|Project by Mosquito||posted 12-23-2014 05:19 AM||1192 views||1 time favorited||10 comments|
This all started with a simple board, some nails, and some green twine on something my wife found on Pinterest…
Then, we were out shopping for other stuff, and found some little battery powered “charm” lights, in the shape of little light bulbs. “Hey, think we could use these with that string Christmas tree idea?” Sure, why not…
So that’s what we did. Then, “Hey, can we back light it too?” Sure, why not…
Oh, I did manage to get her in the shop to help me (basically, I showed, helped coach, and let her do a bulk of the work). It was done completely with hand tools; only the soldering iron (and the LEDs) killed any electrons.
Note: What follows will be long, with quite a few pictures. It’s my “project log” with a somewhat step-by-step of how we made it.
First, we drew out some lines to roughly follow. We made some holes with an awl for where we’d put some of the nails (we used the largest carpet tacks we could find, for their ‘rustic’ look)
I used the marking knife around the piece, and used a chisel on the top to make a ‘knife wall’ for her to use. I showed her how to use a backsaw for wider boards, because I thought it would be easier for her to keep it on the line than a panel saw. She did great.
I did about 2/3 of the planing, on the far side (“I have short arms, I can’t reach that side, can you do it?”), and she did the rest towards the front. This was to remove our reference lines, leaving only the awl holes we made (and colored in with pencil)
I started out by tracing the battery box, and then using a straight edge and my marking knife and chisel to start the recess for the battery box. My wife helped with some of the chisel work too
Used the router plane to clean it up to depth (I ended up chopping a good amount of the waste out with a chisel before this step)
The battery box had to be recessed, as we made some little pieces to add screws to for hanging it on the wall. The battery box fits snugly, and you can still access the switch, and get the battery cover off with out taking it out of the recess.
I made a little “trunk” to hide the wire for the lights, as it came through to the front. There’s a hole drilled in the pine board, and then I ripped this small scrap, and chopped out a stopped groove for the wire to run through.
We did the same recess for an A23 battery holder, to power the LED strips on the back. This time, she tried her hand at mortising techniques.
Then it was time to start pounding in some carpet tacks.
I was given a hard time, because my line (bottom) was “too perfect”. So we had to bend a few out of straight to make it match up with her two rows better… I was told we were going for “rustic”.

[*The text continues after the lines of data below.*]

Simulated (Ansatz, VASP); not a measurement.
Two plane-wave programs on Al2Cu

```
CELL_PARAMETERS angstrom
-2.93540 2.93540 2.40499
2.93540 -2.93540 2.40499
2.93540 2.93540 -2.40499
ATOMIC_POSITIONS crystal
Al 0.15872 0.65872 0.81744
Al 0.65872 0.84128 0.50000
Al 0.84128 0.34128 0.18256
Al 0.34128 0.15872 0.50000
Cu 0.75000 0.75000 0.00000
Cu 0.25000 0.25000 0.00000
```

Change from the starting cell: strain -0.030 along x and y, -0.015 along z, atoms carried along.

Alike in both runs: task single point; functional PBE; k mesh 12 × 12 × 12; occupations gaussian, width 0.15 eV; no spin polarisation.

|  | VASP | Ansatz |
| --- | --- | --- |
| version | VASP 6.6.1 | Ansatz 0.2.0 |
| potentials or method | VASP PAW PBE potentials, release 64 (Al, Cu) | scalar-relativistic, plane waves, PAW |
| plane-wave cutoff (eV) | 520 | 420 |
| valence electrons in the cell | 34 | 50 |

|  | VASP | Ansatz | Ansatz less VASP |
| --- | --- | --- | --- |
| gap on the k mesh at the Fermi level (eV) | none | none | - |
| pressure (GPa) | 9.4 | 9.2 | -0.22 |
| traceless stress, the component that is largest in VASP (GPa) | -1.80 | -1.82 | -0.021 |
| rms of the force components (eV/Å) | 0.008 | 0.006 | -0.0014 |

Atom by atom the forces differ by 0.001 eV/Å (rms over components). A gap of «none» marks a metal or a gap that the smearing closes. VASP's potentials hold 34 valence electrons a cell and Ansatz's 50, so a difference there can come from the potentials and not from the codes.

Then it was time to string the lights. The lights were fed through the hole and channel in the trunk piece, then wound around the various nails.
Now it’s time to wind the string… I sat this part out.
I had to wait for all the parts to show up to make the circuit to power the LED strips on the back. It’s just an A23 battery holder, and a switch. I got it all soldered up and stuck to the back of it.